But this happy state does not last for very long. A mere 160 kilometres after our last refuelling stop there’s hardly any hydrogen left. We slow down and make it until the clock says 182.3 kilometres. Alex von Kropff pulls out his laptop again and heats the tank up at a mouseClick. That will increase the pressure in the hydrogen tank. And we do indeed manage another two kilometres. But that really is the end of the line. Eight kilometres to the next scheduled refuelling stop and we are stuck.
Shell Hydrogen and Linde AG are handling the fueling by providing trucks of hydrogen.

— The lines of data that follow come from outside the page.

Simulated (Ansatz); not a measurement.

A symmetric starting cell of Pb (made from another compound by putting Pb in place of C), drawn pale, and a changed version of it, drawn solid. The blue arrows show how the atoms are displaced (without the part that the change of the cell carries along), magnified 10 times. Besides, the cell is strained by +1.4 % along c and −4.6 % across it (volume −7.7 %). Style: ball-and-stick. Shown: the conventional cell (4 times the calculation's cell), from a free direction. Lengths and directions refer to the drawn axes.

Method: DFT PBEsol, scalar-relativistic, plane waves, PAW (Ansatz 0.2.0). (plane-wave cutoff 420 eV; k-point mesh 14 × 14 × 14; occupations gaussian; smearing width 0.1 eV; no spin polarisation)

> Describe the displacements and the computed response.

Another 175 kilometres to the next refuelling stop, this one in Hammering. And the weather is still not really to our liking. The Opel only wants to take 70 percent of its liquid hydrogen on board. Reason? the wind is too strong. Is our fuel station easily upset by the weather? In a manner of speaking, yes says Dr. Gerd Arnold, head of the department for hydrogen storage and infrastructure at Opel. When refuelling, gaseous hydrogen is released from the Zafira tank. If the wind is blowing the wrong way, sensors register the hydrogen escaping and immediately interrupt the process. Safety first. If there were a network of hydrogen stations this would not be a problem, because the gas would be drawn off and locked in airtight tanks, Arnold explains.
The demonstrations and trials that are part of the recent DOE investment are important -- practical experience will yield very useful data and insight, even into areas such as controls and interface.